Category Archives: The Blink of An Eye

View From The Top

2000 SRWC Magny Cours

October 1st 2000 at Magny Cours, pit stop for the JMB Giesse Ferrari 333 SP, David Terrien out and Christian Pescatori in, on their way to the fifth victory of the season. They took podiums whenever they competed and were Champions by some clear margin.

John Brooks, November 2013

Eye of the Storm

2001 Rolex 24

Another image of the 333 SP, this time shot during the 2001 Rolex 24. I wrote a while back about this race and had this to say about this fabulous car.

Perhaps the Ferrari 333 SP of Risi Competizione was the most popular choice for the top step of the podium at the race’s end. A hotshot team running the car, a driver line up that consisted of Ralf Kelleners, David Brabham, Eric van de Poele and Allan McNish plus the beautiful, sonorous Ferrari seemed to be the obvious selection. McNish has had his eye on a Rolex since winning his class in 1998 at Daytona, the year before the watches were awarded to all class winners not just the overall victors. Of course we are all too gentlemanly to ever mention this small omission in his career, maybe this would be his best chance to get hold of one the fabled timepieces. Fastest lap in practice of 1:41.118, if not in Qualifying, seemed to support the argument. 

2001 Rolex 24

The race was run in conditions more often found at the Nürburgring than Daytona Beach, cold and grey to start then a deluge, most unlike Florida as we Brits imagine it to be sunny all the time.

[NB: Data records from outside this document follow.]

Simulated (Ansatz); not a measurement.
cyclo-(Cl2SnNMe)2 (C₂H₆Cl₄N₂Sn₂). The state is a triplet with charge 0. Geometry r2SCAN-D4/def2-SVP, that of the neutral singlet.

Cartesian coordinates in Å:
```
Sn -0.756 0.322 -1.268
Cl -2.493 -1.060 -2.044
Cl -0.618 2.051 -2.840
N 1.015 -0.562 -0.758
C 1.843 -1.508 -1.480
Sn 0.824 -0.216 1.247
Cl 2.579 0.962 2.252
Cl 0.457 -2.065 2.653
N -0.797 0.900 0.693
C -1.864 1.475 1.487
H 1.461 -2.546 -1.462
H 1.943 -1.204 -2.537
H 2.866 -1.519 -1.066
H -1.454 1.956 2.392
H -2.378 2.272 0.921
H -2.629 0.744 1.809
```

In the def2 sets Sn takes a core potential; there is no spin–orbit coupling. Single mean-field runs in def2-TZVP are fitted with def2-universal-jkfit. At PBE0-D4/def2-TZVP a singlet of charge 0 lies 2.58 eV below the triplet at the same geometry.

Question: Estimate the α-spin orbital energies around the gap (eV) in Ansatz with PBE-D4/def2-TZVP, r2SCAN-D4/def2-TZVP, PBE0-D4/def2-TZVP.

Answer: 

More thoughts from the past…………

Most of the photographers showed good sense and stayed either in the warm, dry Benny Khan Media Centre or hid under awnings in the pits. Me? Well, Regis Lefebure and I headed out to the back straight, where we spent several hours trying make some sort of acceptable images in the murk. I reckon he got better results than I.

In this sort of dull stuff it is almost impossible to turn Chicken Shit into Chicken Salad. The 2001 Rolex 24 was a personal landmark for me, it was the last race that I shot entirely on film. By the time I crossed the Atlantic again to shoot the ALMS season opener at Texas I had acquired a Canon D30. Digital had arrived, that genie had escaped and things would be very different. Photographers would go on to be software operators, mind you the crap ones would still be crap.

2001 Rolex 24

On track things took their usual course, hard racing and hard luck.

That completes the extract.